So here's just one example of what it's like with me and my mom. I was awakened by the phone ringing at 8:30 this morning, and it was my mom. The first words out of her mouth were, "I've been waiting for you to call me to tell me happy birthday! Why haven't you called me yet?!?" And then I said, kind of groggily and bitchily, "I'm not even AWAKE yet! You need to hold your horses!" And then we laughed, got off the phone so I could go make coffee, and I called her back. Not exactly a Hallmark moment, but that's what we're like with each other. And no, I didn't even send her a card (because I'm a jerk), but she doesn't hold that sort of jerkiness against me, because she's my mom, and not my friend. (But, to be fair, my friends don't hold that jerkiness against me either. I'm a lot of great things, but thoughtful in the way of sending greeting cards is not one of them.)

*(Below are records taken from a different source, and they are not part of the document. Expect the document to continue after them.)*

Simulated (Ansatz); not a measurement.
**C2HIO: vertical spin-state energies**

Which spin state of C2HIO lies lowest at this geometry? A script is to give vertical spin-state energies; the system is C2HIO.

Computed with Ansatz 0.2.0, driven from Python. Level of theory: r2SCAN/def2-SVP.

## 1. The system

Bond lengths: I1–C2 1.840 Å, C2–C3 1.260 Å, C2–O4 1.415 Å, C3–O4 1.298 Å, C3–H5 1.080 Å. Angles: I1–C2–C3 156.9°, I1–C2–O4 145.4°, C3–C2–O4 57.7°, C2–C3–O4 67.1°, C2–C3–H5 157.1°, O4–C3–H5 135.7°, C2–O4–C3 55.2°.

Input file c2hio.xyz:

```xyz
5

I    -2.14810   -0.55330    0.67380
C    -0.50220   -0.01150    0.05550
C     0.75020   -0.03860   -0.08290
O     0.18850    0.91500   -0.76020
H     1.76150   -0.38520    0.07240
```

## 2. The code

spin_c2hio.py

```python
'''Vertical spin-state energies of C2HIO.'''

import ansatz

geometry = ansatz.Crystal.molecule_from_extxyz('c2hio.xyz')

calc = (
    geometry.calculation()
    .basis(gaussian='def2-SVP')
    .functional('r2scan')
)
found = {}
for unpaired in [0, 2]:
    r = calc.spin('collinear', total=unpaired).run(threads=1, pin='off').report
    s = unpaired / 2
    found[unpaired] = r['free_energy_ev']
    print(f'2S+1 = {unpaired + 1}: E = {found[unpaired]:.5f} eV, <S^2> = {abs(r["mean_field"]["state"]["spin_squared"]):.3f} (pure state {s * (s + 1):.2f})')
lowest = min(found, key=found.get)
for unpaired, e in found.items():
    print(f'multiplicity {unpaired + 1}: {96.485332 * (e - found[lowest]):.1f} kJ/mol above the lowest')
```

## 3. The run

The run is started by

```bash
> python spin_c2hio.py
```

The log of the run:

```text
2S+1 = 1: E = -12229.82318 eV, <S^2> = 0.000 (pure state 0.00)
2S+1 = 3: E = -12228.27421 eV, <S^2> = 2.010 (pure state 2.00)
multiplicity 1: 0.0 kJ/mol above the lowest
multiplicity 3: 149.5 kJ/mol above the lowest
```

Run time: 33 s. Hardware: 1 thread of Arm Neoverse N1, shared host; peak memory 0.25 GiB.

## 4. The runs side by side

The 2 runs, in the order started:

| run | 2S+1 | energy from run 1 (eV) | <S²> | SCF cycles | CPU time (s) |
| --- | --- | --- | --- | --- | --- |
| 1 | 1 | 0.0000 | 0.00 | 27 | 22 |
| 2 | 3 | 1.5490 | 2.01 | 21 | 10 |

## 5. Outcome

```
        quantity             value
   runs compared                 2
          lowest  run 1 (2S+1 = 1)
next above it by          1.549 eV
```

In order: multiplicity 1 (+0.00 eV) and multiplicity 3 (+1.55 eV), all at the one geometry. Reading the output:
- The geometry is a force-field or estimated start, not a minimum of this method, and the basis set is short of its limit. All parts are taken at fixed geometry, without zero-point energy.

But so anyway, what does all of this have to do with the two posts to which I linked? Well, I think the first thing is that I don't think that my mom was ever terribly thoughtful about what it meant for her to be "a mother" in the way of things like, "can I be friends with someone who doesn't like my kid?" This is not to say that she didn't think about what it meant for her to be my mother, or that her identity isn't really powerfully shaped by having become a mother at 20 years old. But I think that she just sort of saw me as part of the package that came with her, and so whether or not people "liked" me they would have to deal with me. I'm not sure it ever occurred to her that it mattered whether people liked me or not (or that it ever occurred to her that it mattered whether I liked or disliked a particular grown-up). As a corollary to that, she (and my dad, when I was little) expected me to suck it up and to behave appropriately in whatever context they dropped me into. It was a two-way street: people had to deal with me, but also I (as a kid) had to deal with people. And I was put into a lot of situations that weren't necessarily "kid-friendly" in the way that I think my friends with kids now would describe "kid-friendly" environments. I was often the only kid present at grown-up parties, my father took me to the bar with him after his softball games, I remember my mom hanging out with people who didn't have kids and I was expected to keep myself busy and not to interrupt them, etc. And if I didn't behave appropriately for the situation, that was on me - not on other people for not making allowances for the fact that I was a kid. (This is not to say that I was expected to be a 'little grown-up' or something at all times - totally not the case - but when I had to be in grown-up environments, I was expected to behave accordingly.)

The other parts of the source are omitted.